Fishing craft using sail and power are remarkably few in the Indo-Pacific although hundreds of trading dhows and schooners are equipped in this way. A zulu type sail and power fishing boat was recently built in Scotland4. But sailing craft are rare in Europe and Scandinavia. It is to the west coast of America, and the Caribbean waters we must look for working examples of such vessels. Many tuna and salmon trollers use both sail and power. These boats are mostly skippered by their owners. That may be a clue to the reluctance of Asian fishermen to use the system. If the fisherman has no equity in the boat, and if the degree of profit sharing is small, then he will have little incentive to save on fuel. Rather, he will maximize engine use to increase production and reduce steaming time. Perhaps when more fishermen in the region own their vessels, we will see a change in attitude towards economy of operation.
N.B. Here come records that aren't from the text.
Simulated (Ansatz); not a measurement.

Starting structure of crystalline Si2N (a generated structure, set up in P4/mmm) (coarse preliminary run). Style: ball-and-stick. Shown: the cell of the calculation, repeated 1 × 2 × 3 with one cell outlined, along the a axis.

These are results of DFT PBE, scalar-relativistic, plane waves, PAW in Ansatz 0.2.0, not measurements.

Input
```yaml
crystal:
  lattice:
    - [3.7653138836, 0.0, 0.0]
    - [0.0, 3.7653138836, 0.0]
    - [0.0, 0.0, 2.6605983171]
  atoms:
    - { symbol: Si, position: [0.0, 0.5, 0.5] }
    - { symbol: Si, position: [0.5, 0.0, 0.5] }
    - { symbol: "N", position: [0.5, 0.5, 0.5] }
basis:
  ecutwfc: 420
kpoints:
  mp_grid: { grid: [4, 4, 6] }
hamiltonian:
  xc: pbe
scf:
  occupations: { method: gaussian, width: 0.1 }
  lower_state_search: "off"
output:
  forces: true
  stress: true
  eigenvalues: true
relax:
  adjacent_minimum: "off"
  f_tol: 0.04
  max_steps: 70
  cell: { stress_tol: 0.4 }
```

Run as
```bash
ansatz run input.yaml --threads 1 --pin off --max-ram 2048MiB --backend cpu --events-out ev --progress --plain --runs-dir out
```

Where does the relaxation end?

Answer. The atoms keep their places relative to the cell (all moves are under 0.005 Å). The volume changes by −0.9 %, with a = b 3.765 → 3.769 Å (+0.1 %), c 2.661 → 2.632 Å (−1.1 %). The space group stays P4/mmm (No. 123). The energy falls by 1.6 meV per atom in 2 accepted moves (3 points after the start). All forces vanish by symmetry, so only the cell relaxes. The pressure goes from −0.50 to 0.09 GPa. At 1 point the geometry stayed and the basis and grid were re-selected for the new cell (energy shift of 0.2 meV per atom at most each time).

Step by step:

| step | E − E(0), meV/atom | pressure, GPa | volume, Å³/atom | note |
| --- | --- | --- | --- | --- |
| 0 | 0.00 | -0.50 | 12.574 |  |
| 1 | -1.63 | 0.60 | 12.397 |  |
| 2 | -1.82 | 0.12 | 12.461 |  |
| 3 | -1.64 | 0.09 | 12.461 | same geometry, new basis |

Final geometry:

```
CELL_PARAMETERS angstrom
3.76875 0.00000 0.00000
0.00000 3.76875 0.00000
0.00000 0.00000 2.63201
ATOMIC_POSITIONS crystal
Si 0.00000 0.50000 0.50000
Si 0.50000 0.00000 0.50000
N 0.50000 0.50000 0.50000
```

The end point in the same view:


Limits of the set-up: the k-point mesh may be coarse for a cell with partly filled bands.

1 Cole, R.C. and Greenwood-Barton, L.H. The Mechanization of Fishing Boats. Tropical Science, Vol. V, Nos. 3 & 4. London, ITP, 1963.
2 Ref.: Windy Solution. Time Magazine, p. 18, September 10, 1979.
3 Thomson, D.B. Pair Trawling and Pair Seining. England, Fishing News Books, 1978.
4 A Way to Sail Out of the Fuel Crisis. Fishing News International, Vol. 18, No. 7, July 1979.
Examples of some American sail and power fishing boats are given in Figure 16. Such vessels work the eastern Pacific from Central America to Alaska. Although they are partly sail powered they are very modern vessels equipped with crew comforts and with echo sounder, radio-telephone and even refrigeration. That degree of sophistication would not be needed for most applications in the Indo-Pacific. Crew requirements are relatively small and this also would be an inappropriate saving in regions where labour costs are low and unemployment is high.
The captain and owner of one of these vessels reports on his experience thus: “We designed the Sail Fisher for fishing albacore tuna and it worked out very well for that purpose. It was 16 meters overall and could carry about 17 tons of frozen fish. Power was 3–71 G.M. diesel engine of around 85 shp which gave an 8.5 knot cruising speed at about 11 liters per hour. This is about half the power of many comparable fishing boats. The trolling and sailing gear were laid out so the boat could be fished under sail, although we seldom did so because the boat was so economical to run and fuel (at that time) easily available. We regarded the sails more as an emergency power source, but in remote areas they certainly could have been used to stretch the fuel supply whenever the wind was favourable, and would allow the boat to prospect for fish in areas where it would not be economical for a power vessel”.
“It would seem to me that sailing fishing boats could be used to advantage in developing fisheries by offering economical operation and unlimited range, and the ability to return to port in the event of mechanical breakdown. The higher initial cost for the sailing rigging is offset by the use of a smaller engine and the savings in fuel”1. Those comments by an experienced Pacific Coast fishermen speak well for the potential benefits of sail and power fishing craft.
1 Short, K.C. Poulsbo, Washington. Personal letter, Nov. 22, 1978.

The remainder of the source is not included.